On April 27, 2002 we became parents for the first time. My precious daughter, Jaala, entered the world at 2:32 PM that spring day. I will never forget standing in the nursery, holding her for the first time, feeding her for the first time, changing her diaper for the first time, and looking into her eyes the moment she opened them for the first time.
I was in love. Any apprehensions I had about fatherhood melted like snow on a warm winter day. As I studied her every movement, drew close when she yawned just to capture her precious baby’s breath, I dreamed of her entire life.
I saw her in school, working hard to be the best student she could be. I envisioned her playing a sport, acting in a musical, or joining the debate team. I closed my eyes tighter and could see her entering the work force — strong, confident, and courageous. I even dreamed of the day we stood back and marveled at what our baby girl had become — whatever she dreamed of becoming, or doing. Because the world, as we saw it then and see it now, is filled with wide-open opportunity, whether you’re male, female, white, black, hispanic, asian, gay, straight, faith-based, or non-faith-based.
Never in a billion years did I envision my daughter marginalized, side-lined, lower on the ladder, or forced to settle for less because of her gender, or race. In fact, if you asked me back then, and even today 14 years later, I would tell you I’d fight to the death to defend her right to freedom, equal rights, and fair treatment. Why? Because, as a human being, she deserves it.
That’s why I nearly stood up from my desk yesterday and applauded President Barack Obama’s recent Glamour article, “This Is What a Feminist Looks Like.”

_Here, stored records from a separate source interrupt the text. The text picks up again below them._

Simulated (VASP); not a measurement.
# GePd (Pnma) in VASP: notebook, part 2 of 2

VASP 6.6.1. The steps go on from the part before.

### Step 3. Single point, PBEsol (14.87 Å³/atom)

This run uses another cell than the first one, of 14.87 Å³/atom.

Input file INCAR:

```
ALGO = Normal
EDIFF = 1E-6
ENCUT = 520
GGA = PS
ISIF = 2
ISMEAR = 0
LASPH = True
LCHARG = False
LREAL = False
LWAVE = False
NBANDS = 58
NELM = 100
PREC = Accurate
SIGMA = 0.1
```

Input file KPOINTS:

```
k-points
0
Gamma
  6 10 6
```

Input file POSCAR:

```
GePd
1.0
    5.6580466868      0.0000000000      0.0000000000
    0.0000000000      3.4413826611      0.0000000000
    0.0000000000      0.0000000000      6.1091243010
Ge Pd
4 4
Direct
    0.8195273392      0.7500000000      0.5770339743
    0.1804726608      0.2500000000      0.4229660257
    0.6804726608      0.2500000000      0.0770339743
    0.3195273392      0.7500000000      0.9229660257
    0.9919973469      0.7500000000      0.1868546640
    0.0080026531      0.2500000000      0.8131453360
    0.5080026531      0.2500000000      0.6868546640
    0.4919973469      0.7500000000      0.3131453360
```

As I read his words, “We need to keep changing the attitude that raises our girls to be demure and our boys to be assertive, that criticizes our daughters for speaking out and our sons for shedding a tear. We need to keep changing the attitude that punishes women for their sexuality and rewards men for theirs,” my heart jumped, and tears filled my eyes.
I may not have always agreed with him on politics, but this? Oh this, I could get behind. As a feminist dad and husband, I believe to the core of my being that my wife and daughters are equal to me and every other man on this planet. I’ve often said, I never want to look behind me and see my wife or daughters following me. I want to look beside me and see them standing next to me, in equality, as fellow human beings! Plus, as husband to my wife who is strong, beautiful, and a leader, and dad to my four daughters who are strong, beautiful, and also leaders, I’m super-sensitive to anything feminist-related. I couldn’t stop reading his words. And I couldn’t stop nodding in agreement!
I too am now “living above the store,” as he states it, in reference to becoming the president and living and working in the same building. After 17 years working outside of my home, I’m now a full-time dad and writer, working within our home, while my wife works in the city. I too have received a precious gift. For many years, as I spent lots of time away from home, I had to work hard to be the kind of husband and father I wanted to be, just like Obama did when he was a State and U.S. Senator, being gone from home for hours, even days, at a time. The gift of being at home, for me, is the same — I’ve had the pleasure of watching my young daughters grow into strong, confident, kind-hearted, and vocal young women. They are becoming the leaders they were meant to be.
But, like Obama says, I also see the subtle and not-so-subtle social cues and stigmas that culture feeds women. I understand the pressure my daughters, and my wife, are under every day. I watch my 15-year-old daughter look at herself three or four times in the mirror before leaving the house, just to make sure she looks the “right” way — and by “right,” I mean the way this culture tells her she ought to look. I see my wife worry about whether or not she can measure up in the marketplace. Whether her skills are up to par, or her talents are good enough. My heart becomes heavy because deep from within me, I believe my wife and daughters are beautiful, talented, and equal to any other human being, male or female.
These words from our President are pure gold:
“We need to keep changing the attitude that values being confident, competitive, and ambitious in the workplace — unless you’re a woman. Then you’re being too bossy, and suddenly the very qualities you thought were necessary for success end up holding you back.”
Never should the women who live in my home be afraid to be who they are. I believe my wife is a leader, both in our home, and in her workplace. Never should she be treated as anything less than that. And, never, ever, ever, should she, or my daughters, be given less of an opportunity, salary, position, or responsibility because they are female.
That’s why, during the Superbowl in 2015, when Always aired the #LikeAGirl commercial, I was in tears. The tears also flowed this year when I watched Disney’s Dream Big Princess campaign. I’m not ashamed in the least to admit that I balled like a baby during both. Why? Because they’re both right. Our girls should be proud to be who they are. They should be free to dream big. And we should do everything in our power to make sure they can!
Mr. Obama, you are right:
“It’s absolutely men’s responsibility to fight sexism too. And as spouses and partners and boyfriends, we need to work hard to be deliberate about creating truly equal relationships.”
For our daughters … for our mothers … for the world … for the future!